Talk:Combining character

From Wikipedia, the free encyclopedia
Jump to: navigation, search

The merger[edit]

Oppose Combining characters and dead keys have nothing to do with each other. One's a Unicode feature and the other's a keyboard feature. --/ɛvɪs/ /tɑːk/ /kɑntrɪbjuʃ(ə)nz/ 01:35, 17 November 2005 (UTC)

I agree the co\ncepts, while related, are quite distinct. A-giau 03:51, 29 January 2006 (UTC)
I agree too - no reason to merge pages. Can we get rid of the 'suggested merge' tag? Richard Donkin 08:59, 29 January 2006 (UTC)

stub[edit]

I dont really think this article is a stub...

Color coding?[edit]

Could someone please explain why the tables are broken down into different colored zones? Thanks. -- Fullstop 19:49, 2 September 2007 (UTC)

Text from dead key[edit]

With the advent of Unicode character encoding it is possible to combine any available diacritical mark with any other character. The “combining diacritical marks”can be found in Unicode space U+0300–U+036F. For example, you can combine “˜” (U+0303 Combining Tilde) with “p” so you get “”, whether this makes sense or not.

More exotically, you can combine “ ̐” (U+0310 Combining Candrabindu) with “” so you get “∞̐”.

In case this is useful for this article. —Random832 13:51, 20 September 2007 (UTC)

Purpose[edit]

What is the purpose of combining characters, given that all the combinations used by real languages are intended to be encoded as real characters anyway? This article should answer this question. — Timwi (talk) 22:19, 29 May 2011 (UTC)

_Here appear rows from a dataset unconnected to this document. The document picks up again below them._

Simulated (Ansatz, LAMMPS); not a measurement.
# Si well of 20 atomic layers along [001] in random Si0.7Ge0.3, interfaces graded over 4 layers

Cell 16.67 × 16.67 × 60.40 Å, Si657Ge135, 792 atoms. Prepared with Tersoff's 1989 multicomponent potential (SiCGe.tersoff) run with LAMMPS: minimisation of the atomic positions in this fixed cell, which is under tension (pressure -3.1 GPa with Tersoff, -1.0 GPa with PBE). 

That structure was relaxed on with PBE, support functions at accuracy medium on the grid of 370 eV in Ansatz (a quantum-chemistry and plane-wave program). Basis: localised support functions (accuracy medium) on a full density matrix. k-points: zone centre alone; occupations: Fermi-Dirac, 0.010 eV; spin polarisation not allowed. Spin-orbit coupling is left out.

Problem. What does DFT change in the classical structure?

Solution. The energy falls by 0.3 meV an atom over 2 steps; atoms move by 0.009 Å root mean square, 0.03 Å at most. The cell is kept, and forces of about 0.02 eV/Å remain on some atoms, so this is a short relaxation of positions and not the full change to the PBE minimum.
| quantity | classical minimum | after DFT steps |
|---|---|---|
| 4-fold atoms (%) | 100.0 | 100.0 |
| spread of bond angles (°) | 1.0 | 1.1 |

Your question is based on a false premise. There are actually many languages which use combinations of diacritics and base characters that are not precomposed in Unicode. Furthermore, the Unicode Consortium has explicitly stated that they do not want to add more precomposed characters if there are combining characters already available that can be used to construct them. That means that precomposed characters are actually deprecated in a sense, and the Unicode Consortium certainly does not intend for all combinations in use to be encoded as precomposed characters, but rather quite the opposite. Most of the precomposed characters that they have defined are actually compatibility characters that only exist because they were already defined in some other character set standard, e.g. VISCII. You also do not seem to have considered what you mean by “real language”, given that there are probably more than 6000 out there, and there are many orthographies and writing systems that have yet to be accepted into Unicode. — 128.189.187.210 (talk) 18:49, 3 September 2011 (UTC)

Unicode Consortium must change their politika![edit]

U.C. must add precomposed characters for really exist languages in code table (but not lot of mindless arrows, dingbats and emoticons, as they do). Combining diacritical marks do very difficult edit the text and often look ugly. --Jugydmort (talk) 12:40, 24 September 2012 (UTC)

  • The problem, quite simply, is that there are so many different letters and variants. Just take the latin alphabet, for example- French, for example, has four different variations of e: è, é, ë, and ê, and some like Icelandic add several unique characters such as 'Þ'. Multiply this times dozens of languages, each with their own quirks, and you can begin to see the problem- and the latin alphabet is the simplest of the many alphabets that unicode has to include. Creating prerendered characters for all possible variants of all letters for all languages would take tens of thousands of different characters, a huge number of which would be found only a handful of words in their parent language. And then you need unique codes for all of them: To fit that many into the value chart with any sort of organization, the unicode values would need to look like international phone numbers... not to mention I would pity the poor soul trying to make a universal font for that system. Creating combining marks is quite simply the most efficient solution to a complicated problem- a simple four character code for the base letter forms in an alphabet, plus a second four letter code to get a variant if needed. By using the combining mark method, even extremely complex alphabets like Devanagari can be represented in a mere 128 characters (enough to fit on a standard keyboard, and a manageable number for font creators) but can still create the thousands of unique letters and letter variants of the language.--Scorpion451 rant 16:03, 29 January 2014 (UTC)